AWS EKS

The AWS_EKS layer monitors Amazon Elastic Kubernetes Service (EKS) clusters. SkyWalking ingests EKS observability data through OpenTelemetry — Container Insights / CloudWatch metrics scraped into OAP — and reshapes it into cluster, node, and pod metrics. It groups under AWS in the sidebar.

In Horizon’s sidebar this layer’s entities are renamed to fit the EKS model: services are listed as Clusters, instances as Nodes, and endpoints as EKS services (the Kubernetes services running inside the cluster). The AWS_EKS layer enables the Service (Cluster), Instance (Node), and Endpoint (EKS service) scopes; it does not enable a topology, traces, or logs tab — EKS reports metric data only.

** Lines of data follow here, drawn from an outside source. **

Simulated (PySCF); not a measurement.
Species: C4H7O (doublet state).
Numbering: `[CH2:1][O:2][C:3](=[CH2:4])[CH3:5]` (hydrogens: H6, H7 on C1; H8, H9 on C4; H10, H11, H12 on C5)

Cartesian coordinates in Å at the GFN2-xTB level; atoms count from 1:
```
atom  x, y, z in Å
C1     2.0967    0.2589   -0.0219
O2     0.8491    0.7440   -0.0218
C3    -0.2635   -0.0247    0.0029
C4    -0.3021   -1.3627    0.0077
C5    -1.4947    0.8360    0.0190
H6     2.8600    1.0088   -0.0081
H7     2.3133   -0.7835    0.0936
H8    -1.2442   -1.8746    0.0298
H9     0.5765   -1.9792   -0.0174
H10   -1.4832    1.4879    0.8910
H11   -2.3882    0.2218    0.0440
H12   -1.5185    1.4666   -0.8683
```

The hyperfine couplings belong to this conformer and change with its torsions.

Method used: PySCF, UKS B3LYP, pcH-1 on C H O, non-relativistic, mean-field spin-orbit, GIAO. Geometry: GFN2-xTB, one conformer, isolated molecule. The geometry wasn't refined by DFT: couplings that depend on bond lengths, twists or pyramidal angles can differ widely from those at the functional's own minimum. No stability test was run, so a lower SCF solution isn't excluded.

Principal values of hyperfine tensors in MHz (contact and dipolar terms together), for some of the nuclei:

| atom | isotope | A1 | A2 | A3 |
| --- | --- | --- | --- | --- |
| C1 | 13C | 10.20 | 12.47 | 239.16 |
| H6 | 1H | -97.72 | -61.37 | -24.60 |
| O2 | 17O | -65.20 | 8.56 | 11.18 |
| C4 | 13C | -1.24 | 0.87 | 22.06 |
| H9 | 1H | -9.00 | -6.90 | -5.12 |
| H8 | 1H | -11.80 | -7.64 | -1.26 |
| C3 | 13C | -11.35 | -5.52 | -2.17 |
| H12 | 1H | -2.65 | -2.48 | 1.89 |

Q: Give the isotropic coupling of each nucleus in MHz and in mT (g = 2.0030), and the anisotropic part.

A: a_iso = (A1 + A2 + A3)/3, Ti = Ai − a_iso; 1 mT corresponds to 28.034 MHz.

This page is the operator reference for the bundled AWS_EKS dashboard: what you see on each scope and what each widget means.

The widgets and metrics below are read from the bundled AWS_EKS template; if an operator has published a customized AWS_EKS template to OAP, the live dashboard reflects that copy instead. See Layer Dashboard Templates for how the bundled default, your local draft, and the OAP-published copy relate.

Cluster list

Before opening a cluster, the layer landing page lists every EKS cluster with four sortable columns, sorted by Nodes by default. Each column shows the latest reading averaged across the window:

  • Nodes — number of nodes in the cluster (latest(eks_cluster_node_count)).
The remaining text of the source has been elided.